Artificial grass is about convenience. It’s a time-saving alternative to a natural lawn which lets people can enjoy a beautiful garden without the need to fertilise, mow or water their lawns.

The practicality of artificial grass, combined with changes in the UK climate, has seen its popularity skyrocket in recent years. Research from Aviva has shown that one in 10 homeowners with outside space has replaced at least some of their garden’s natural lawn with artificial grass.

And that means a big chunk of people are potentially thinking about swapping natural grass for synthetic turf. 

Artificial grass can last 15-20 years, but this depends on many factors, including the installation quality. Laying artificial grass in a garden can be a bit trickier than it looks, so hiring a professional to install artificial grass will help avoid costly mistakes and ensure a lush-looking lawn.

How much artificial grass do I need?

Before removing the existing turf, measure the garden to determine how much artificial grass you need to order. Like a carpet in a house, synthetic grass is measured in m², so work out the length and width of the area you plan to cover and multiply them to get your total. Always allow for extra length, as you will lose some when trimming and fitting.
Artificial grass often comes in rolls that are 2m or 4m wide, so consider this when measuring to minimise joins and keep installation simple.

You can measure the size of the garden by mapping it out on a grid system or do a rough sketch on paper and use a tape measure. 
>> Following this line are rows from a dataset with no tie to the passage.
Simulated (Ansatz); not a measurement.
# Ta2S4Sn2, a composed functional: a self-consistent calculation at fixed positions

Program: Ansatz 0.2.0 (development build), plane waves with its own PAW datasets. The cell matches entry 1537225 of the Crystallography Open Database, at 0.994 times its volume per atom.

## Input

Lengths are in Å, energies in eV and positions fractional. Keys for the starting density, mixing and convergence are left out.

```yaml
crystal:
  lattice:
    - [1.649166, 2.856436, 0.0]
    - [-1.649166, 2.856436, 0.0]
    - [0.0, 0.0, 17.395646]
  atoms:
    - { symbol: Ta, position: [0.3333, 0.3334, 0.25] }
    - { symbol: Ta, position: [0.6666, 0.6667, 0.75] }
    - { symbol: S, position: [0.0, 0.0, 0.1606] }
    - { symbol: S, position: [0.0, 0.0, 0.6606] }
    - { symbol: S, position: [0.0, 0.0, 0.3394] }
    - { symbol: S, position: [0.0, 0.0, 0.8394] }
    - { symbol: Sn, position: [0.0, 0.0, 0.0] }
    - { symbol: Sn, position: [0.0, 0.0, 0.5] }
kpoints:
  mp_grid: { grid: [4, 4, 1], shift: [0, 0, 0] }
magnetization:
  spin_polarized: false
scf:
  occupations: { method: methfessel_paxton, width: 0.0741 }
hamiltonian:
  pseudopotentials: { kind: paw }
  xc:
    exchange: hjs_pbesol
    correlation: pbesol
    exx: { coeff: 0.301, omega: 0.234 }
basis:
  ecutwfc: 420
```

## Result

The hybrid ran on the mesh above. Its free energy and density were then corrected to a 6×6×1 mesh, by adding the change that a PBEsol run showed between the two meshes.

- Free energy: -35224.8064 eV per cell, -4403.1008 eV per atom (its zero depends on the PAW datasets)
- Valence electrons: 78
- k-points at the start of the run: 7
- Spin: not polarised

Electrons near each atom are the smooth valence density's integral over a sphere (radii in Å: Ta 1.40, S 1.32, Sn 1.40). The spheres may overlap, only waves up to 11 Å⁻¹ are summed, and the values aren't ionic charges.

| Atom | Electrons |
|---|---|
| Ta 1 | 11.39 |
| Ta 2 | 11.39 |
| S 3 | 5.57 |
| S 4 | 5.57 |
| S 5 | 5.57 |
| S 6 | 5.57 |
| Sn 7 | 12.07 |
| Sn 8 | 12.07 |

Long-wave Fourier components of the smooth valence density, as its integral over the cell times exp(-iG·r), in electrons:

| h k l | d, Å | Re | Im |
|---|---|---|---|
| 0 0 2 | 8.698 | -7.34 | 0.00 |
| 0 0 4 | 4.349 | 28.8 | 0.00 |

Remember, it’s always best to double-check your measurements, so don’t place an order until you are 100% satisfied with your measurements. As well as a tape measure to see how much m² of artificial grass you’ll need, the right tools for the job will make installing artificial grass straightforward.

How to lay artificial grass on soil

The key steps for laying artificial grass on soil.
 

Remove existing turf

1. Remove existing turf

Clear the area of existing turf. For small areas, you can use a shovel to do this. Hiring a turf cutter will speed things up if you have to tackle a big garden. A cutting depth of between 40mm to 50mm is often recommended, ensuring cables or water pipes are below this depth. Remove large stones and bricks.

Create edges

2. Create an edge

While edging systems aren’t essential, they help give artificial lawns an attractive finish. They also separate the grass and flower beds while securing the perimeter, so edges don’t lift and cause a trip hazard.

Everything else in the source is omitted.